Hamline News

A Few Recent Graduates Share What's Next


The stories of recent Hamline graduates are as varied as the Pipers themselves. 

Paige Natzke ‘19 secured a position at The Chartis Group, a Chicago healthcare consultancy. Liz Ronald ‘19 was accepted into the Masters in Forensic Anthropology Program at the University of Tennessee, Knoxville. Maddie Guyott ‘19 has joined the Peace Corps and will be working in Peru. 

The Career Development Center (CDC) provided resources and assistance that helped many students achieve their goals.

Work for a Dream Employer

Abby Guthrie ‘19 secured a job with the Bureau of Criminal Apprehension (BCA) after an internship with the organization.

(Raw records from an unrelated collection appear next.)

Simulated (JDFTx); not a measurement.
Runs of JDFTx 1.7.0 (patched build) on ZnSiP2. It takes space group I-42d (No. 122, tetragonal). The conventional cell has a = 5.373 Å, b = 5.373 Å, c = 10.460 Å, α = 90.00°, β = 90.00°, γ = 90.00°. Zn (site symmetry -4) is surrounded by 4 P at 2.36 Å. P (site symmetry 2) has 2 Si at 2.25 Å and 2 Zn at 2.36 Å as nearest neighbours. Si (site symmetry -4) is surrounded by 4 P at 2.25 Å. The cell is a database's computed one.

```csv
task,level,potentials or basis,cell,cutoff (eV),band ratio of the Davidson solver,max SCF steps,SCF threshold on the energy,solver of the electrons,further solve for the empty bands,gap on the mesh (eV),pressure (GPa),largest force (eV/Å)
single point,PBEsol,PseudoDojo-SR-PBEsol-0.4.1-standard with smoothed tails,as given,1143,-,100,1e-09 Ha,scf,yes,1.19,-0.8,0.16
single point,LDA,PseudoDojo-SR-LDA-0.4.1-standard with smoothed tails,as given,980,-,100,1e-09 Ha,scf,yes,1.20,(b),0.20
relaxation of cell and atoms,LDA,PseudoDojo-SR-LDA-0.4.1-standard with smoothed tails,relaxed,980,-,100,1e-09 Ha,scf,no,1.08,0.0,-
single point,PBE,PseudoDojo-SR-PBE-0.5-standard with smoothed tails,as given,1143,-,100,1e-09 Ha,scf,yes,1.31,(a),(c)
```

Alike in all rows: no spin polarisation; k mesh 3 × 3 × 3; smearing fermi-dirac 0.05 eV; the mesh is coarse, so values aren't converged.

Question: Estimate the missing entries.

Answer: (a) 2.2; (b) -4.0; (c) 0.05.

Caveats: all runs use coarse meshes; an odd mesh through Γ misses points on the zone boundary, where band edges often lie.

Guthrie, a criminology and criminal justice major with a minor in legal studies, felt that her classes prepared her for the report writing and communication with the public that is required of her position. The professional experiences of her professors was also valuable.

“They gave real-life lessons and showed proof that these theories and strategies are used in the field on a daily basis,’ said Guthrie. “I learned more from their work stories and lectures than just reading a textbook.”

Her experience working at the CDC was helpful because she learned interview techniques and became comfortable in a professional setting.

“They really work with their student workers to advance their professionalism and prepare them for life after graduation,” Guthrie said. “Without their resources, I don't think I'd be exposed to the opportunities that I was fortunate to have as an undergrad,” she continued.

A career counselor at the CDC suggested that Guthrie build her LinkedIn profile and connect with people who worked in her fields.

“Eventually I reached out to someone who was a criminal intelligence analyst at the BCA - exactly my dream job -- and he responded. I set up an informational interview and he gave me a tour of the BCA,” said Guthrie.

From that tour, Guthrie landed an internship that led to a part-time temporary job, which continues today.

“As an intern, I worked on a really big case that we had, and wrote a 40 page report for our Board. My supervisor was impressed my by statistical analysis skills and wanted me to stick around for future projects,” said Guthrie.

Going to Graduate School

Gabrielle Brown ‘19 is off to the University of Jamestown in North Dakota for her Masters of Leadership. At the same time, she will assist in the track and field program. The new adventure is a step into a career as a head coach for a collegiate track and field team.

Brown captained the Hamline track and field team, worked as a resident assistant, and was a member of the Black Student Collective.

Her senior year at Hamline was full of significant accomplishments. She broke indoor school sprint records, was chosen for student-athlete awards by peers and coaches, and a few days after commencement earned her third All-American honor in the 100 meter hurdles at the NCAA Division III outdoor meet.

The Hedgeman Center was an influential resource for Brown, a first generation college student and communications studies major. The positive support from staff at the Center improved her confidence and her performance during graduate school interviews.

Coming into her senior year, Brown turned to the the CDC for help organizing her graduate school search.

“The staff made me a checklist of what to do,” Brown said. “I walked out of appointments feeling confident in my next steps.”

“I consider Hamline home. It feels like family and I am super grateful. People have my best interests at heart and I can always reach out,” said Brown.

Securing a Critical Internship

Ikram Mohamud ‘19 will continue her educational journey in a professional internship with Step Up, where she will prepare 14 and 15 year-old Minneapolis young people to enter the workforce.

Mohamud, a management and religion double major, worked with youth at previous internships with the school district in Faribault and a position with Urban Scholars, a leadership development internship that introduced her to the Step Up program.

Step Up is an employment program for at-risk youth and immigrants.

“I will work as a job coach and help place them in internships,” Mohamud said. The goal is to “...Catapult them into the workforce,” she continued.

She prepared for the position through academics and leadership roles in the Hamline University Student Congress (HUSC) and other student organizations.

“I understand what teamwork means, that people have different styles,” Mohamud said.

Mohamud learned office skills that can be applied at work, such as navigating office culture, while in her work study role at the CDC.  She also turned to staff members Mara Stommes and Masha Finn for help updating her resume and writing cover letters.

Interview preparation, including mock interviews and reviews of job application materials were other services that Mohamud used.

“Working with them helped me be confident about the process of finding and applying for a job,” Mohamud said.

Hamline’s CDC assists students and alumni as they explore, prepare for, and make successful transitions to life after Hamline. It is open all summer and can support students for up to 3 years after graduation.